Figure 4 shows that the mesh was refined in important flow regions around the truck in order to capture accurately the complicated turbulent flow field due to flow separation and recirculation in those regions.
2.4. Test Cases
The baseline case and four cases with different configurations of drag reduction devices, as shown in
Figure 5, were simulated in the present study.
Baseline case.
Case 1—baseline case with four CVTDs mounted on the trailer’s front face.
Case 2—baseline case with five CVTDs mounted on the trailer’s front face.
Case 3—similar to case 1, plus roof deflector and side extenders.
Case 4—similar to case 2, plus roof deflector and side extenders.

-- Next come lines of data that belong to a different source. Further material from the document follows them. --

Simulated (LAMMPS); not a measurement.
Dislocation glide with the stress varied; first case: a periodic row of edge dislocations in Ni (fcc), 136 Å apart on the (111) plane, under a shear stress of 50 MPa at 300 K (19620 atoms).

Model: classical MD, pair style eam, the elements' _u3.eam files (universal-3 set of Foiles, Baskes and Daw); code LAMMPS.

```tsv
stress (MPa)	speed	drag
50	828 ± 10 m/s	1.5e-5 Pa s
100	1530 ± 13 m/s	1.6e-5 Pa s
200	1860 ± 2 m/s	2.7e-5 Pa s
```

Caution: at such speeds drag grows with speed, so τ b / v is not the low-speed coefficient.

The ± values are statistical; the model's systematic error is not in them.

The dimensions of the CVTDs were 0.026 m in the streamwise direction (x-axis), 0.305 m in the vertical direction (y-axis), and 0.01 in the spanwise direction (z-axis).
4. Conclusions
Turbulent flow over a simplified tractor–trailer truck model was simulated using the RANS approach to assess the effectiveness of four drag reduction device configurations deployed on the tractor and gap region. The surface pressure distributions, velocity fields, and turbulence intensity levels in the gap region were thoroughly analyzed to understand how the drag reduction was achieved for those four configurations. The main findings are summarized as follows:
This study further confirmed that the major drag reduction mechanism was the elimination of a high-pressure region on the top part of the front face of the trailer, whereas the reduction in the turbulence level by stabilizing the flow inside the gap region via the use of CVTDs played only a minor role in the overall drag reduction.
The most effective drag reduction configuration among the four different configurations tested in the current study was case 4, with a roof deflector, side extenders, and five CVTDs. The employment of the roof deflector on top of the tractor successfully eliminated the high-pressure region on the top part of the front face of the trailer more or less completely, making it the main contributor to the overall drag reduction. In addition, it cut down the amount of flow entering the gap region significantly, which helped to reduce the turbulence level inside the gap region.
The use of side extenders resulted in the elimination of two narrow, vertical high-pressure regions near the edges of the trailer’s front face, which contributed to a further drag reduction. These two narrow, vertical high-pressure regions were formed because the width of the tractor was slightly smaller than that of the trailer, so a small amount of flow impinged directly onto those two regions. The use of side extenders prevented this flow impingement and hence eliminated those two high-pressure regions. Furthermore, the amount of flow entering the gap region from both sides was reduced by the side extenders, which helped to reduce the interaction of flow inside the gap region, leading to an additional reduction in the turbulence level.
The CVTDs mounted on the front face of the trailer had several benefits: 1. reduction in the inward turning flow from both sides of the gap; 2. stabilization of the flow inside the gap region; 3. decreased cross flow inside the gap region. Nevertheless, the amount of drag reduction due to the use of CVTDs themselves was limited, and slightly more drag reduction is achieved with five CVTDs than four.